The good news is that the guy came on time. I was a little worried at first but he actually showed up around 7:30ish. Now for the bad news....they had my address wrong somehow. The guy called and said he was having trouble finding my house and asked if the address was XX51 and I told him no, it's XX58. I don't know about everyone else but to me 1 and 8 don't sound alike AT ALL. Because of THEIR mistake the guy said he would have to call his supervisor to see if he could even do the install....great.

After he called, I had to call and get them the change my address. The first woman I talked to told me that I had to reschedule the entire thing because it was at the wrong address. Needless to say I was pissed because it wasn't my fault, it's theirs. Then she said she was gonna transfer me to whoever I needed to talk to but instead she disconnected me *sigh*. So now I had to call back again and sit on hold forever until I got a real person all the while staring at the clock and wondering if I would get this done in time to get to class. The next woman I talked to was WAY more helpful and she changed the address and everything and once I told her the cable guy was standing right there she talked to him for a bit and he was able to finish the installation...yay!

After all that everything ended up being okay but it was still a pain in the ass. The guy didn't leave until almost 8:30 because of all the extra drama of being on the phone forever trying to get things straight. The real downside was that I ended up having to pay more than what I was originally told because they had to cancel the entire order that was at the wrong address. The woman told me that September prices were now in effect so that's what I was being charged. LAME! It was only $10 more per month but still....

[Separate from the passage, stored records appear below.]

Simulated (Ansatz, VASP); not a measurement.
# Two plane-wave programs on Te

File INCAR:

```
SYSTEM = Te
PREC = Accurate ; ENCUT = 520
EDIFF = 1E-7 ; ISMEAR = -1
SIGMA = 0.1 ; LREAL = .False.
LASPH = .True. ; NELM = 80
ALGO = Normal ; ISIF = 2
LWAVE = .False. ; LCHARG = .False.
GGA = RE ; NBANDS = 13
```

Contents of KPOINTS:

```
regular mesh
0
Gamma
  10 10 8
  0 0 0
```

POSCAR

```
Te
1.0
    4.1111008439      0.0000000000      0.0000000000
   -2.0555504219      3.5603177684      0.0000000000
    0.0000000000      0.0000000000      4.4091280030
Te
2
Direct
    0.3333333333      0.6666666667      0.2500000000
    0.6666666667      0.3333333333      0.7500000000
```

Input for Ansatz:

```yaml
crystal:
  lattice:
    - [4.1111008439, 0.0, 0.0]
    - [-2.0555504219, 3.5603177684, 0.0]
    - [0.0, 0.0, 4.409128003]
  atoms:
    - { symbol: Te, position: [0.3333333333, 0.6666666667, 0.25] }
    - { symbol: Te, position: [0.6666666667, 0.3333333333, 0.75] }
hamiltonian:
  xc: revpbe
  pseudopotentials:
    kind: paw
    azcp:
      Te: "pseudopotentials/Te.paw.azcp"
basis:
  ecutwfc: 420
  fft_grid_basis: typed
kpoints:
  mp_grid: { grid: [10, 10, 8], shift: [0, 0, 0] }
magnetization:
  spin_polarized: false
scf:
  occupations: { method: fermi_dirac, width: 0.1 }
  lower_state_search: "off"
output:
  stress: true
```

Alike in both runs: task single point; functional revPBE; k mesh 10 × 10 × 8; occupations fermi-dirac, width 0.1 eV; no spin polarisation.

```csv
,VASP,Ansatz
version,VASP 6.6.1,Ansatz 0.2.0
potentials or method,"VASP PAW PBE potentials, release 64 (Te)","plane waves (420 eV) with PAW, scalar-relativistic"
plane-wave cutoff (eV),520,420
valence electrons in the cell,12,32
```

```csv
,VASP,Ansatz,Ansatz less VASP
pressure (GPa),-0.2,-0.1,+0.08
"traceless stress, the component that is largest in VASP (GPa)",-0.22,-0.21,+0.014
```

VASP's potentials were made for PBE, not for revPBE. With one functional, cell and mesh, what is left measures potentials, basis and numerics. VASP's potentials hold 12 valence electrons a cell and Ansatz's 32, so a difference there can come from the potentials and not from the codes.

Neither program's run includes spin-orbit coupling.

On the bright side, I made it to class in time for my med math test and I got 100%....YAY!

Sunday, August 29, 2010

I'm Back...

Not that I ever really left. But by back I mean back at school. To be honest I didn't really miss being in Philly at all and I can't wait to go home. It's not like I have many friends left here anyway. Most of them moved away after they graduated. Classes start tomorrow and I'm already dredding everything about this week. Not to mention that I have no cable or internet until Friday (I'm typing this in the computer lab). And of course I still don't have a roommate....ugh. Hopefully someone will be moving in soon but it's taking entirely too long to find someone so it's really stressful.

In addition to that nonsense, it looks like I may need to take yet another class in order to graduate. This wouldn't be annoying if I hadn't been told before that I did NOT need this particular class. Even then I could deal with it but of course the class doesn't fit in with my nursing schedule. Color me surprised :/. I don't know why but I feel like it's always one step forward, two steps back for me. Maybe I need a vision board or something to put some positive thoughts out into the universe for myself. I just don't know what to do about anything right now. I feel like I'm in a borderline state of depression, or maybe it's just homesickness.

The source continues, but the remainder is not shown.